By Dinesh Varadharajan, Chief Product Officer (CPO) at Kissflow
The low-code technologies have crossed the chasm from disruptive trend to proven paradigm. The global market for low-code application development platforms (LCAPs) is estimated to be worth almost US$28 billion this year and predicted to surpass US$182 billion by the end of the decade. The Arab Gulf region looks set to take a sizable slice of this pie as countries like Saudi Arabia and the UAE continue to host low-code summits and their governments look for ways to accelerate digital transformation against a backdrop of IT skills shortages.
Done right, low-code’s value proposition is simply too good to be passed up on. Line of business gets to innovate without having to wait for an available IT staffer to conduct formal requirements gathering and use-case analysis. Meanwhile, beleaguered IT departments can concentrate on the big-picture projects without having to wedge departmental quick wins into the schedule.

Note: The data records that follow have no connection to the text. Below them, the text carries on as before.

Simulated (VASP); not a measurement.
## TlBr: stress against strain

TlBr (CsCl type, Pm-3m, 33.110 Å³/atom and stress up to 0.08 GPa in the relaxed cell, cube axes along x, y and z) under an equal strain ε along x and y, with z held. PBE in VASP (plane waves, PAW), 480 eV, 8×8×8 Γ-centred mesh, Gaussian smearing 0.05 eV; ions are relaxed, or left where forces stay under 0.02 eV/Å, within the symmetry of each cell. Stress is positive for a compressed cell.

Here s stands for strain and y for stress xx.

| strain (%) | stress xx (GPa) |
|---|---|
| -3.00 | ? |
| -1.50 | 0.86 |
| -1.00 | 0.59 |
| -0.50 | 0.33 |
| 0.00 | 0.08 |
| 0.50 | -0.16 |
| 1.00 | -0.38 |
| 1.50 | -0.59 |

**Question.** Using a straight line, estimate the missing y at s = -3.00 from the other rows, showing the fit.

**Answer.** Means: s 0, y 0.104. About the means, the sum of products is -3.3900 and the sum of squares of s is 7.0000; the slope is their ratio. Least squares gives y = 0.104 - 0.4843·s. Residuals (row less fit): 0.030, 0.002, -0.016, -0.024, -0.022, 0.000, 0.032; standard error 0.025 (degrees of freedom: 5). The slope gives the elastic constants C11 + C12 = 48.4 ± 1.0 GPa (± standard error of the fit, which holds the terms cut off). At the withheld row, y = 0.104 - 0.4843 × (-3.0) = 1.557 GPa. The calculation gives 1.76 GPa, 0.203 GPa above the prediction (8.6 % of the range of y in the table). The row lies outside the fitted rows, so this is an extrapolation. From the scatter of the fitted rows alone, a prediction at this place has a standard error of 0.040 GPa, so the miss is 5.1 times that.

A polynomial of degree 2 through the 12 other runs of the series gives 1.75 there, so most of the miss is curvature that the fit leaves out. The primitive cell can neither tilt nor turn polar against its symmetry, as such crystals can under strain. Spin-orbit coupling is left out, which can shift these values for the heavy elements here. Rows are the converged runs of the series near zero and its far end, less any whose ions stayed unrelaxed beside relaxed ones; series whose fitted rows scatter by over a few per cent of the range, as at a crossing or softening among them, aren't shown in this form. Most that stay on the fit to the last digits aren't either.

However, for “citizen developers” to achieve their full potential, they must be trusted to run with the ball. This means creating an environment where their efforts to develop applications are fully encouraged, without IT teams giving up the reins of control. After all, CIOs and IT departments answer to boards, to regulators, and to a range of other stakeholders and must therefore strike that delicate balance between empowering citizen developers, while still ensuring their resultant actions are in line with security best practices and regulatory frameworks.
Conflict resolution
This is an entirely natural conflict. Business executives are expected to think outside the box in a modern commercial landscape rife with competition and customer expectation. IT is expected to rein in risky behaviour and ensure that digital assets are performing the tasks for which they were built or procured. When the world of innovation and competitiveness meets the world of checks and balances, how does the clash resolve itself? We see the rise of shadow IT – a nebulous mist of unknowns and lost visibility. A swamp of risk.
Here we have just described both the world before low-code development emerged and the world that is trying to adopt it. Low code can solve the problem of shadow IT but only with the support of the IT function. And yet, we see IT departments across the region showing reluctance in opening the LCAP toolbox for their non-IT colleagues.
If the analysis of workforce dynamics has taught us anything, it is that ‘employees will find a way’. And while their workarounds might indeed enhance productivity, each has the potential to introduce its own risk – from a simple lack of control right up to and including a dangerous security vulnerability.
Curing blissful ignorance
Low-code is nothing less than the democratisation of app development. It is the alternative that has appealed strongly to the business executive who does not want to wait for the slow development process to begin. They will opt for functionality every time, blissfully unaware of the dozens of best practices IT staff would integrate. They may never even consider the sensitivity of the databases they access, or whether they are authorised to use a particular system. This presents a clear risk and strengthens the case for IT to be solely responsible for application development.
But a forward-looking company will see this as the stifling of innovation. And also see that it is unnecessary. All that is required is a governance framework that empowers employees to innovate freely while allowing IT to keep one hand on the wheel. This can be accomplished through carefully crafted policies, effective training of employees and leveraging the right tech. Any citizen developer should (as professional developers do) be looking beyond mere functionality to understand potential risks.
It is also worth highlighting that governance does not always mean control. This holds especially true at the present moment when governance can mean offering encouragement to end users to be successful and to deliver business value. IT professionals should subscribe to this mindset and focus on facilitating the enablement of citizen developers. This means empowering them to deliver business outcomes, not just how to use low-code tools to develop applications.
In other words, IT must stand behind citizen developers while understanding that they need to be trained in matters of risk. Some LCAP vendors such as Kissflow already include powerful governance capabilities in their offerings, enabling IT teams to monitor developed applications and their interdependencies, to know what data is being accessed, and by whom. Interfaces like these allow controls to be toggled for all applications through a single click, meaning organisations can scale up their pool of developers (technical and citizen) without having to worry about added complexity in governance.
Real guide rails
Low-code development’s potential to add value up and down the value chain, across departments, and all at every rung of the enterprise is clear. All that is required for IT and every business unit to reap some of that value is the right guide rails. After that, innovation can proceed safely… and unhindered.